Divided Opinion Over Stablecoin Regulation
Despite several demands to speed up the bill passage process, sources in the know revealed that all is not as rosy as it appears. According to the statement of one insider to Bloomberg, the lawmakers are undecided on some parts of the regulation.
The point of dissatisfaction with the bill, per the Terra collapse, is stablecoin regulation. The lawmakers are debating reducing the circulation of stablecoins, especially in non-EU transactions.
Additionally, lawmakers are working on introducing a threshold to the number of tokens allowed in transactions.
Meanwhile, experienced cryptocurrency commentator Patrick Hansen noted that there is a reason why stablecoins are about to be regulated. According to him, the aim is to stop substituting the Euro currency in the EU bloc.
Furthermore, lawmakers are divided on whether NFTs should be included in the new bill.
Crypto’s Environmental Impact is a Concern
The MiCA bill may have addressed the Proof-of-Work (PoW) issue by planning to ban it, but the problem persists. As per Bloomberg’s report, the environmental impact of PoW mining is of great concern to lawmakers.
As a result, the EU Parliament might be forced to request more disclosure about energy usage from crypto miners. Governments in most countries of the world are interested in the energy consumption of the crypto industry. New York recently voted in favor of a blanket ban on cryptocurrency mining.
The anti-money laundering regulation is another area of interest that the EU decision-makers may include. The money laundering bill was approved in the early days of the year, which will subject crypto service providers to strict transaction reporting.

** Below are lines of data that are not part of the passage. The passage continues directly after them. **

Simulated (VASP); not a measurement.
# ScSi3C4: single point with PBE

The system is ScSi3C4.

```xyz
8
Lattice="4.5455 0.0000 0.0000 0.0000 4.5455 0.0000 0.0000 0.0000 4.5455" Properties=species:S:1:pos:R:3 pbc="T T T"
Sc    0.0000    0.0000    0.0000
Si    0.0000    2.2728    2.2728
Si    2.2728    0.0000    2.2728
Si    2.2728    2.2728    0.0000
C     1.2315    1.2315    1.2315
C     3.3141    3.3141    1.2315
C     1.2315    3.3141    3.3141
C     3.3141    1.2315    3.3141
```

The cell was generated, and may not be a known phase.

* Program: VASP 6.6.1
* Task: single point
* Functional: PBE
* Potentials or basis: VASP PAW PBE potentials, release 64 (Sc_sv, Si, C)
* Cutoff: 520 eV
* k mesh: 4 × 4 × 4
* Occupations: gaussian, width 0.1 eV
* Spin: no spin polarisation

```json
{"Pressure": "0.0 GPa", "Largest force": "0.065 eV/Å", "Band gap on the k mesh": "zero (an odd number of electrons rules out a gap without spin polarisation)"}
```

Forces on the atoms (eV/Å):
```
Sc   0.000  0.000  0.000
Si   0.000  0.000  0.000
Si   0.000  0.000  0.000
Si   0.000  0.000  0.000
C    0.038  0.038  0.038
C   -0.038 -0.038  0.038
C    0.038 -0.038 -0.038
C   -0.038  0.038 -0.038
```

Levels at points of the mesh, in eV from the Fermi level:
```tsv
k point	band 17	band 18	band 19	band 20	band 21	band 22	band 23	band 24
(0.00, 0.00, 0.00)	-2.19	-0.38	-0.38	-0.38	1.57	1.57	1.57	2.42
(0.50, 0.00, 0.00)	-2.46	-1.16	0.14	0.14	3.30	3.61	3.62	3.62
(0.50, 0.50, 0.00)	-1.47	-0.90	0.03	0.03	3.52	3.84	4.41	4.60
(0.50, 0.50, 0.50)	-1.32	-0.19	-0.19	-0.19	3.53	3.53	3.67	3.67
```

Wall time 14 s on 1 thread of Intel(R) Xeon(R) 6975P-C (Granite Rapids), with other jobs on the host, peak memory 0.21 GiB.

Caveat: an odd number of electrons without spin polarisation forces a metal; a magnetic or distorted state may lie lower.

The anti-money laundering move against crypto firms was met with a backlash by the industry players. Many expressed displeasure with the proposed bill, calling it an agenda against the crypto industry.
However, some critics believe that the industry should not be subject to the same laws as the traditional financial sector.
Meanwhile, regulating the entire crypto space has its unique challenges, and how far the new regulation goes will be known in the coming weeks.